It is a perfectly pleasant tush, if a little, shall we say taut. But its power to fascinate comes from an odd and very British mixture of snobbism and prudery. We can't quite believe that a posh girl can have actual, you know, private parts, or anything even hinting at nearby privities. That photograph of the late Princess Diana, the sun shining through her skirt. She was a Lady! And had legs! And we all know where legs lead! Think of Liz Hurley and That Dress. Hurley isn't posh but she speaks proper innit, and you could see her flanks! Move around a bit from the flanks, and where do you end up, eh? Eh?

Yet Pippa's Arse would be considered a paltry thing by our grandparents. A butt of scrawn, a pederastical sort of a rump, overly athletic and ungenerous. Not a sensual or childbearing behind.

Today we think we're right. That progress has finally led us to the perfection of buttockry. That Pippa's Arse is, perhaps, the Platonic patootie of which all others are imperfect copies.

But we're wrong. It's as much fashion as anything else. Women's bodies change, contrary to nature much of the time, in almost every age. Sometimes they had ribs removed to achieve the eighteen-inch waist. Sometimes they had bags put in, to achieve the GG bust. Conventional wisdom has it that this is something fashion - in other words, men - have inflicted on women, leading them to spend their lives in often agonised debate with food.

Not so. Or, rather, not only so, as Louise Foxcroft's latest book Calories and Corsets - published just in time for the post-Christmas ritual of self-mortification - reveals.

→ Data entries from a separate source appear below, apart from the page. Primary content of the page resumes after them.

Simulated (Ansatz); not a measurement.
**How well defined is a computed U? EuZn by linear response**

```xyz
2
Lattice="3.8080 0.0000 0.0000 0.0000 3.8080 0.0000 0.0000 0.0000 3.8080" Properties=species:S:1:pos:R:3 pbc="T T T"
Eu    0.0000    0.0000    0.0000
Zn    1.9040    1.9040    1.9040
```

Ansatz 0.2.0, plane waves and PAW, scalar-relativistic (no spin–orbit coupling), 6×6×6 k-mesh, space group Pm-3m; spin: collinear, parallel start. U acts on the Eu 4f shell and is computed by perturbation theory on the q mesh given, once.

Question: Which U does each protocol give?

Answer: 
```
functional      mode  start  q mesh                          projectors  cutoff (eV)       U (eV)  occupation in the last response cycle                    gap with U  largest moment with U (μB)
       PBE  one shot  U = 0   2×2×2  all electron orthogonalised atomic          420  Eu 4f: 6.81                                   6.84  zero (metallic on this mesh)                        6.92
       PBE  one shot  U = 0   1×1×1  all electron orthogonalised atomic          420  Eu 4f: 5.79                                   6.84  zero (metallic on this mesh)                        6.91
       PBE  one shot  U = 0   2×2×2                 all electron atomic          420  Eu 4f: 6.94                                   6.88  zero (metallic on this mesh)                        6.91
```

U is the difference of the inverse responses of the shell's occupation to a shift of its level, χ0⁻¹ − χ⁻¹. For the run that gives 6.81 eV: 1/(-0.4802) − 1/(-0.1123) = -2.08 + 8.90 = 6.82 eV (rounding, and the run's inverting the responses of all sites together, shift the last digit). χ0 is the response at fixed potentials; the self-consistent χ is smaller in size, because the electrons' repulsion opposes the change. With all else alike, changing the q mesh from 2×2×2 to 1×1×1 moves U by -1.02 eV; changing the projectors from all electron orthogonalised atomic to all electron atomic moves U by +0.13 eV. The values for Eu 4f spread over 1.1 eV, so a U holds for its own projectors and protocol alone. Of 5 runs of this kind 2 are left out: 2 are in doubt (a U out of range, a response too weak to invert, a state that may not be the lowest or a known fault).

Men, too, have been in that same anguished discourse. Lord Byron's weight was constantly up and down. Coleridge had terrible problems in his giblets from eating too much. Samuel Johnson expanded like a balloon as he got older, and hated it. 'Liberty' Wilkes made light of his corpulence and ugliness, claiming that given 30 minutes with any woman he could talk away his appearance. And any teacher will tell you that eating disorders, over the last decade particularly, have made grim inroads into the lives of young men.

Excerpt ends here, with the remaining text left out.